Apple Inc., the world’s most valuable technology company, has lost its edge among investors, according to the latest Bloomberg Global Poll.
Hedge funds sold large stakes of the iPhone maker’s stock in the first quarter, Apple shares are down 40 percent from last year’s high and the company paid higher interest rates for a recent bond sale than Microsoft — in a PC trumps Mac moment.
Now, 71 percent of poll respondents say the Cupertino, California, company has lost its cachet as an industry innovator, which includes 28 percent who say it is permanent and 43 percent who say it may be a temporary hiccup. There are still true believers; 23 percent said Apple remains the best in the business. Six percent were unsure.
“They’ve definitely lost their momentum,” said Lionel Mellul, 43, head of the cash equity business at Sunrise Brokers in New York, a poll respondent. “It’s still at the point where they might turn things around. They still have a strong brand.”
Chief Executive Officer Tim Cook said the company won’t introduce a product to add to its innovations — the iPod, iTunes, the iPhone and iPad — until the U.S. fall, one of Apple’s longest stretches without a fresh gadget since at least 2000.
Apple remains the most profitable technology company, generating $41.7 billion last year. In the global handset business, the iPhone accounts for 57 percent of the industry’s profits, according to Canaccord Genuity.
Many of Apple’s major products are facing increased competition from Samsung Electronics Co.’s top-selling Galaxy phones, Amazon.com Inc.’s Kindle tablet reader and Spotify Ltd.’s music service.

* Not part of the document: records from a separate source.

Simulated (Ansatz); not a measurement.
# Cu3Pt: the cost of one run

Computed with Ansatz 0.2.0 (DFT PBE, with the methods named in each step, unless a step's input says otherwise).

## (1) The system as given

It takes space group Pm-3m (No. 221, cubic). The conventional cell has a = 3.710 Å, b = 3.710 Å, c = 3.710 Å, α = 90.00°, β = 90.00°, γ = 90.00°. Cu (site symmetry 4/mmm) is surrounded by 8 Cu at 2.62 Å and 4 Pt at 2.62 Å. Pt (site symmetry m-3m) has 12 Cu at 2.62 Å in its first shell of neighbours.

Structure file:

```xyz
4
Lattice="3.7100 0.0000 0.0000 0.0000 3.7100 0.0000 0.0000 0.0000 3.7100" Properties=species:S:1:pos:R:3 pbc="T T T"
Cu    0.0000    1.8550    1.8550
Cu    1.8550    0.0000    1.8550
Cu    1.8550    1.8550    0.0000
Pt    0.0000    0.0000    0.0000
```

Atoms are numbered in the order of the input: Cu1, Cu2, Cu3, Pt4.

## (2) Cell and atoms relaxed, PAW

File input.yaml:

“Apple is innovating around the same things which, in my mind, is not really innovating,” said Gala Prada, 42, head of pension funds and portfolio manager for Fiatc Seguros in Barcelona, who answered the poll. “There are companies like Samsung — which are taking the lead right now innovating in all kinds of consumer and electronics products — which also make Apple, on a relative basis, look a little bit behind,” Prada said.
The popular perception had been “that Apple could do no wrong, the iPhone and iPad were the best, most innovative products on the market, and all competitors are struggling to keep up,” said Michael Cumming, 35, a senior equity analyst with Scout Investments in Kansas City, Missouri.
“That has changed mainly because of the success of Samsung’s latest products that are very stylish and offer some features not available in Apple products,” he said.
Investors have sent Apple’s shares down almost 40 percent from a September high closing price of $702.10 amid slowing sales and profit growth. The company last month reported its first quarterly profit decline in a decade and predicted the slide would continue in the current quarter.
Hedge funds such as Tiger Global Management LLC, founded by Chase Coleman, cut its stake by 790,000 shares, or $443.7 million including market losses, in the March period, according to a regulatory filing May 15. Appaloosa Management LP and Tudor Investment Corp. also sold major stakes.
Apple also isn’t getting the best interest rates in the debt market. The company paid higher interest rates for a record $17 billion bond sale than Microsoft, the world’s biggest software maker, did a week earlier.
Steve Dowling, a spokesman for Apple, declined to comment.
Mellul, like other respondents, pointed to the 2011 death of Apple co-founder Steve Jobs as a reason for their response. Cook, 52, who succeeded Jobs, doesn’t have the outsized personality and promotional skills of his mentor, they said.
“That company needs a strong personality at the helm,” Mellul said. “There is a huge challenge and they are at the crossroads where Apple could become the next Microsoft.”
Cumming, a poll respondent, said customers like him are wondering what’s next for the company.
“Most rumors surround a watch or TV from Apple, but I think many people see limited potential for a watch and the TV market has been terrible for so long it’s hard to see how Apple can be successful there,” he said.
Apple fared worse among non-U.S. investors, with 74 percent of European respondents and 83 percent of those in Asia saying Apple has lost its cachet as an innovator. In the U.S., 63 percent agreed the company has either permanently or temporarily lost its mojo.
The survey of 906 investors, analysts and traders who are Bloomberg subscribers around the world was conducted May 14 by Selzer & Co., a Des Moines, Iowa-based polling firm, and has a margin of error of 3.3 percentage points.